High Expectations
Kay Kuzma, Family Times, Volume 1, Number 3, Fall, 1992, p. 1
High Expectations
You can have a brighter child; it all depends on your expectations. Before you're tempted to say, "Not true," let me tell you about Harvard social psychologist Robert Rosenthal's classic study. All the children in one San Francisco grade school were given a standard I.Q. test at the beginning of the school year. The teachers were told the test could predict which students could be expected to have a spurt of academic and intellectual functioning. The researchers then drew names out of a hat and told the teachers that these were the children who had displayed a high potential for improvement. Naturally, the teachers thought they had been selected because of their test performance and began treating these children as special children.

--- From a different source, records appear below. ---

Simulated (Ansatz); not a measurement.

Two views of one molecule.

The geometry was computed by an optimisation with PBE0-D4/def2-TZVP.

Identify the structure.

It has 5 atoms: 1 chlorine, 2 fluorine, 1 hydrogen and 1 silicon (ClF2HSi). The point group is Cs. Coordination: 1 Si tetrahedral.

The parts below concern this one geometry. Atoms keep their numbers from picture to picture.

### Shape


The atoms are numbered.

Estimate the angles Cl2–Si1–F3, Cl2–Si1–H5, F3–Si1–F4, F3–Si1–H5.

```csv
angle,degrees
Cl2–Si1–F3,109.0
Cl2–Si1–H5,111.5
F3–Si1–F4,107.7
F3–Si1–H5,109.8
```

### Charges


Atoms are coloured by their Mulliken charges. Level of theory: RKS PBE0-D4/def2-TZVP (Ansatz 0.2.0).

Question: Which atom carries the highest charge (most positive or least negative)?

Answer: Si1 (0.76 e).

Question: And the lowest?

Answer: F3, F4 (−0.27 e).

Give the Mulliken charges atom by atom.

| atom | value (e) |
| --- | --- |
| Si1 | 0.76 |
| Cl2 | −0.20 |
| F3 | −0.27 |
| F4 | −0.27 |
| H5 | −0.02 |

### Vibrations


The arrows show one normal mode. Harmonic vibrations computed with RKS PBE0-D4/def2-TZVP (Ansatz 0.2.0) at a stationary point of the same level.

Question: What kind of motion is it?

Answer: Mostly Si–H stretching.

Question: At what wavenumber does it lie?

And the most amazing thing happened&md;the spurters, spurted! Overall, the "late blooming" kids averaged four more I.Q. points on the second test that the other group of students. However, the gains were most dramatic in the lowest grades. First graders whose teachers expected them to advance intellectually jumped 27.4 points, and the second grade spurters increased on the average 16.5 points more than their peers. One little Latin-American child who had been classified as mentally retarded with an I.Q. of 61, scored 106 after his selection as a late bloomer.
Isn't this impressive! It reminds me of what Eliza Doolittle says in My Fair Lady, "The difference between a lady and a flower girl is not how she behaves, but how she is treated." You see, how a child is treated has a lot to do with how that child sees herself and ultimately behaves. If a child is treated as a slow learner and you don't expect much, the child shrugs her shoulders and says, "Why should I try, nobody thinks I can do it anyway!" And she gives up.
But if you look at that child as someone who has more potential than she will ever be able to develop, you will challenge that child, work with her through discouragement, and find ways to explain concepts so the child can understand. You won't mind investing time in the child because you know your investment is going to pay off! And the result? It does!
So, what's the message for parents? Just this: Every child benefits from someone who believes in him, and the younger the child, the more important it is to have high expectations. You may not have an Einstein, but your child has possibilities! Expect the best and chances are, that's exactly what you'll get.